The meeting’s second emphasis was how the team would guard Mercer’s Ross Cummings. Coming into the game shooting 39.4 percent from three on nearly eight attempts per game, Cummings fit an archetype the Paladins knew they would face repeatedly in conference play. Two of the SoCon’s top contenders, Wofford and UNC Greensboro, each boasted sharpshooters of the same ilk. To defend him, sophomore Alex Hunter was given primary “no catch” duties, a strategy Furman had not used all season. The team reviewed how and where Cummings liked to get his shots in a quick film session, and simulated the actions in practice that day.
On Thursday the game tips off and everything falls into place. The team’s energy is noticeably improved, and the bench erupts in celebration when sophomore Tre Clark throws down a ridiculous poster dunk. Brown’s replacement in the starting lineup, freshman Noah Gurley, hits back-to-back threes in the first half and finishes with 11 points and six rebounds. And the defense holds Cummings to just 10 points on one of five attempts from behind the arc, with three turnovers.

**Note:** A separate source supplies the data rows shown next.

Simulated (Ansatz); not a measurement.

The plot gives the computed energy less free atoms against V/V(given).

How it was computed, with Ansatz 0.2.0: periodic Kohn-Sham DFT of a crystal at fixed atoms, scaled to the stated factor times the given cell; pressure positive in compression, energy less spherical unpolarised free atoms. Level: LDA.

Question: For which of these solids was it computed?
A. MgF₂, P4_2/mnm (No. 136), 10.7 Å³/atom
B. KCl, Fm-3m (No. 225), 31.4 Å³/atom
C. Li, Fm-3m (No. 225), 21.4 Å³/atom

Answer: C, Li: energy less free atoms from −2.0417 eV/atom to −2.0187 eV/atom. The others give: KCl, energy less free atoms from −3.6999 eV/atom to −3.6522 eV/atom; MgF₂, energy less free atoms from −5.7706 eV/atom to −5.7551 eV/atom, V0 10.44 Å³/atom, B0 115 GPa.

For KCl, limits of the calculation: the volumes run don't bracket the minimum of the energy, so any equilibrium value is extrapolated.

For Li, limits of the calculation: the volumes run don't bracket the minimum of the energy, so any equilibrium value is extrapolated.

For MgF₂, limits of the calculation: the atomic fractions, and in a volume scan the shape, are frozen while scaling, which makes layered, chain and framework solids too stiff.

I'm currently at the Furman-Mercer game and LOOK WHAT JUST HAPPENED
— Matt Craig (@MrMattCraig) January 4, 2019
Sophomore Tre Clark ELEVATING! pic.twitter.com/jUlzIwt9bu
As Richey enters the locker room after the game, the team begins shouting and jumping around, forming a mosh pit around him for a few moments of unrestrained joy. The swagger was back. Richey couldn’t mask his excitement as he addressed the team.
“We locked Cummings up!” he shouted. “That was full-on clamp mode out there. Why? Because we were connected.”
The team responds with a round of applause. Richey recalls Brown’s comments about the lineup change and commends him in front of the team for his humility. Another round of applause. Richey congratulates Rafferty on 1,000 career points. Applause. Richey then lets it die down before uttering a more serious line.
“I asked a lot of dudes to be mature in how we handled the last few days, this adversity,” he says. He mentions the efforts of the upperclassmen, who are set to become the winningest group in Furman history. “The thousand points, that’s great, but what you all have done for the program, that’s special; you’re leaders, you’re freaking warriors.”
With renewed enthusiasm, the Paladins dispatched The Citadel on Saturday and VMI on Thursday to keep pace near the top of the conference standings. Despite the losses, all of the team’s goals are still very much on the table. At 15-2, they are on pace to shatter any number of school records.
“We’ve already done special things,” says Lyons, “but I think we can do a lot more.”
On Saturday, their “no catch” strategy will be put to the test against 14-3 UNC Greensboro and their sharpshooting guard Francis Alonso. With the current strength of the SoCon, Richey knows adversity will strike again before the end of the year. But through this experience he believes his team is better prepared. And with the current state of the NCAA Tournament selection committee, a bid to the Big Dance will be decided by four days in March at the conference championships in Asheville, North Carolina, no matter what.
Even now, Richey refuses to be defined simply by the wins and losses. Just as he did during last season’s decision not to pursue the postseason, or the closing minutes of the LSU game, he tries to maintain perspective.
“We’ve got a little bit bigger vision than just winning games here; we want to have a program,” he says.
He hopes to build up a base of local alumni, hired through his Further the Man program, who can stay connected and invest in future Furman basketball teams.
“We’re not going to have lottery picks, we might have one pro per year,” he says. “But [businesses] might have somebody right out of the gate at 23 years old that’s ready to get something done.”
Two of last year’s four graduates stayed in Greenville, something Richey says has never happened previously. One was hired as a commercial real estate agent, an opportunity that came about when his program mentor called around town and set up three interviews with three top local firms. He comes back to every game and a fair number of practices. The other was hired by Richey himself, joining the staff as a Director of Recruiting. Richey hopes for similar outcomes from this year’s crop of seniors.
The rest of this young team will stay behind, developing into the next set of leaders. The cycle repeats. At this rate, opposing fans won’t be calling Furman o-ver-rated for long.